Over the last year, research is increasingly showing that if you crumple graphene so that it has wrinkles, the material takes on attractive new properties. For instance, researchers at RIKEN in Japan discovered last year that by forming wrinkles in graphene you can restrict the movements of electrons to create a junction-like structure that changes from a zero-gap conductor to a semiconductor and back to zero-gap conductor.

This Japanese research and others like it that have looked at creating wrinkles in graphene have only examined the potential of wrinkling the material once.

Now research out of Brown University has looked to see what happens when you wrinkle graphene repeatedly.

“Our work is unique in that we show hierarchical graphene oxide architectures across multiple length scales due to repeated wrinkling and/or crumpling processes,” said Ian Wong, an assistant professor at Brown, in an e-mail interview with IEEE Spectrum. “Previous work only wrinkled the graphene once, resulting in a simpler architecture with a single length scale.”

In research described in the journal Advanced Materials, the Brown researchers deposited the graphene oxide onto polymer films that shrink when heated. When the polymer film shrinks from the heat, the graphene on top of it begins to compress to the point it begins to wrinkle.

The researchers tried different variations on this process by clamping opposite ends of the polymer film so that when heated it would shrink only along one axis. They found that when the polymer film was clamped at opposite ends, the graphene would wrinkle into parallel lines. When the film was unclamped, the wrinkles would form both along the film’s length and width, which would create random shapes in the graphene.

When the researchers started to take the same graphene sheet that they had wrinkled with the clamped method and then wrinkled it again with the unclamped method, they found that the graphene sheets would compress to 1/40th their original size.
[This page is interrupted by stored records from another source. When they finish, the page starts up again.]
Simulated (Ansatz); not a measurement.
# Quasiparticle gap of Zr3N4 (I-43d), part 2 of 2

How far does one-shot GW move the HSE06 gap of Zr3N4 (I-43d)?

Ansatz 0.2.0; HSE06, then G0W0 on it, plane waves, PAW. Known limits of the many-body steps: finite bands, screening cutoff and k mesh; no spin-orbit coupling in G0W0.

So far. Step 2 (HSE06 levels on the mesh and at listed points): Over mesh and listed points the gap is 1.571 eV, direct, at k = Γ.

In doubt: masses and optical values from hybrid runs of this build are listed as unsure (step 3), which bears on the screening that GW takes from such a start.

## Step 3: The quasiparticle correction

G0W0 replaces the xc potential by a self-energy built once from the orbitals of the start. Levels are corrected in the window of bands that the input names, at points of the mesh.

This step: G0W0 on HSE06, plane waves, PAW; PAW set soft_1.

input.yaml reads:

As some of the previous research in crumpling graphene has indicated, a wrinkled version of graphene may be attractive for wearable electronic applications because of its flexibility. This latest work is no exception and has added the property of water-resistance to its quiver of capabilities.

“After crumpling and wrinkling, the graphene oxide is highly stretchable and flexible without breaking, is superhydrophobic and can retain good electrical conductivity,” said Wong. “Such functionality could be useful for wearable multifunctional devices that can sense and respond to external stimuli, such as chemical detection.”

Also, the researchers found that the repeated crumpling of graphene to the point where it was reduced to 1/40th its original size had promising properties for energy storage.

“Ideally, electrochemical electrodes should display high surface areas, but also permit efficient electrolyte transport to the liquid/solid interface,” said Wong. “Our repeated crumpling permits large areas of graphene oxide to be contained within a much smaller area after three-time compression, which enhances electrochemical current densities by 2000 percent.”

What may be most attractive about this graphene is that producing it is fairly scalable. But if the engineering challenges for making this material applicable to wearable electronics or batteries cannot be met, there may be other applications.

Wong added: “In principle, solution phase deposition of graphene oxide is scalable to roll-to-roll manufacturing. There are also technologies for wafer-scale transfer of nanomaterials. Nevertheless, scale up from bench to manufacturing is extremely challenging. There may be other niche applications based on 2D nanomaterials or complex geometries where these approaches could be useful.”